Wednesday, April 23, 2014

Vintage Car Picker's Heaven - John's Salvage, Seguin, TX

After several straight days of museum and historical site visits, the information was becoming a bit much to digest day after day - like drinking from a fire hose - so a day of some sort of mindless diversion was welcome.

Driving through San Antonio, one quickly realizes it is a hotbed of automotive recycling activity, with the arid Texas conditions providing perfect conditions for the long-term preservation of junk vehicles.  There are something like 100+ automotive scrapyards in the San Antonio area, and several clumped together in a several square mile area south of town.  Always seeking something interesting, I set about determining which yard I'd like to visit (all of them wasn't an option).  A quick google search for "classic car junkyard" revealed the ultimate find!  John's Salvage outside Seguin, TX specializes in classic cars ranging from 30’s, 40’s, 50’s, 60’s, 70’s and 80’s...a perfect place to explore and maybe even look for more horns!

This junkyard is unlike anything I've ever seen before. It is extremely rare to locate a scrap yard devoted almost entirely to vintage cars.  They have over 5000 cars in various states of disarray, stacked on top of each other, trees (really entire forests) growing up out of and between the cars, and decrepit buses and trucks packed full of vintage parts.  Only in the dry Texas heat would vehicles from the 1930's remain in preserved condition to pull parts from them.

First set of horns pulled from the firewall of this '39 Buick.

Vogue RV, a company which later evolved into producing very high-end tour-bus type RV's.





Need hubcaps?  Go look through the supply in the "hub cap bus."  An exhaust manifold? There's a "manifold bus" too.


Circe 1950 Chevy Coupe, from which I promptly pulled the 6V Delco 643 and 644 horns.

"Deluxe," describing the Chevy above.


Datsun Z cars, stacked on top of 60's era Mercedes Benz sedans.  I don't know how they decided to stack all the Z's on Benz sedans, but that was the setup for the entire collection of these cars.  I actually needed a rear bumper for the Supercar, and they had a perfect candidate in stock on the middle car stacked below, but I had no economical way to get it to SC.
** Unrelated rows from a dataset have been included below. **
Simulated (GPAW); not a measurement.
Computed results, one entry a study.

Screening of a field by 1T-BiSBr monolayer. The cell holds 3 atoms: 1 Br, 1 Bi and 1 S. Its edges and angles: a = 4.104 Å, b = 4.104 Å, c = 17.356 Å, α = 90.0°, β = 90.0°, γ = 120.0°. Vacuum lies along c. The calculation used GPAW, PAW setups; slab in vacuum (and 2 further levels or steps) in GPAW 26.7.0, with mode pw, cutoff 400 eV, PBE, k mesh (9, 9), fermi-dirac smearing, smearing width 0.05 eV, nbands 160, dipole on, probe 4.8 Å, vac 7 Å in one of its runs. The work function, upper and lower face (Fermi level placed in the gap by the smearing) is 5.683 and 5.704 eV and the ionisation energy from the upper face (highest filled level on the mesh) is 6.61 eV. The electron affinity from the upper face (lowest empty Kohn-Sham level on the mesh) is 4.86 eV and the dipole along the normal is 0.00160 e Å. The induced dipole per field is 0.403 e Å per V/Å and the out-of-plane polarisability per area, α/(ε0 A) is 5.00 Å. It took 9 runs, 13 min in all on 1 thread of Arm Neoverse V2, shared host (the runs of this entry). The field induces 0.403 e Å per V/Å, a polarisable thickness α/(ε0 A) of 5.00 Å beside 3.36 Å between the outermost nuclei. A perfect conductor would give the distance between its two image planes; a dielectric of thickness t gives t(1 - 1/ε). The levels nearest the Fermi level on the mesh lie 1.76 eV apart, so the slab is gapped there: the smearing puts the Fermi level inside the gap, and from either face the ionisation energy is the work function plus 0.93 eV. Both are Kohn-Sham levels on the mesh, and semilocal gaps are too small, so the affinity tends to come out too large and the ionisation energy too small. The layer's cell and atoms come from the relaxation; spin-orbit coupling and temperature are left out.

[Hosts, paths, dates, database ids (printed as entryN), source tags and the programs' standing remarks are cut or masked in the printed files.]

Horn in-situ on the (?) below.  Still not sure what kind of car that was!

A whole section was devoted to the NOT unsafe at any speed Chevy Corvair, many stacked on top of each other.

Olds Toronado diesel...I remember when GW3 had one of these in the early eighties, and he would have agreed it belonged in the junkyard THEN...

Field full of engines and transmissions...


In all, I pulled approximately 25 6-volt horns from various vehicles throughout the yard, knowing most would likely not work.  The employees were so friendly and even lent me a good battery and a $170 Snap-On electrical tool to test the functionality of my horns.  In the end, I narrowed my collection down to 6 horns, some of which may make it onto our van in place of those that perhaps aren't quite loud enough.

If you are any sort of automotive enthusiast and ever in the San Antonio, TX area, a trip to John's Salvage in Seguin will be unlike anything you've ever experienced.  I spent 6 hours there looking through the relics, and I barely nicked the surface.  Bring a trailer.  There are a few whole cars you will want to buy.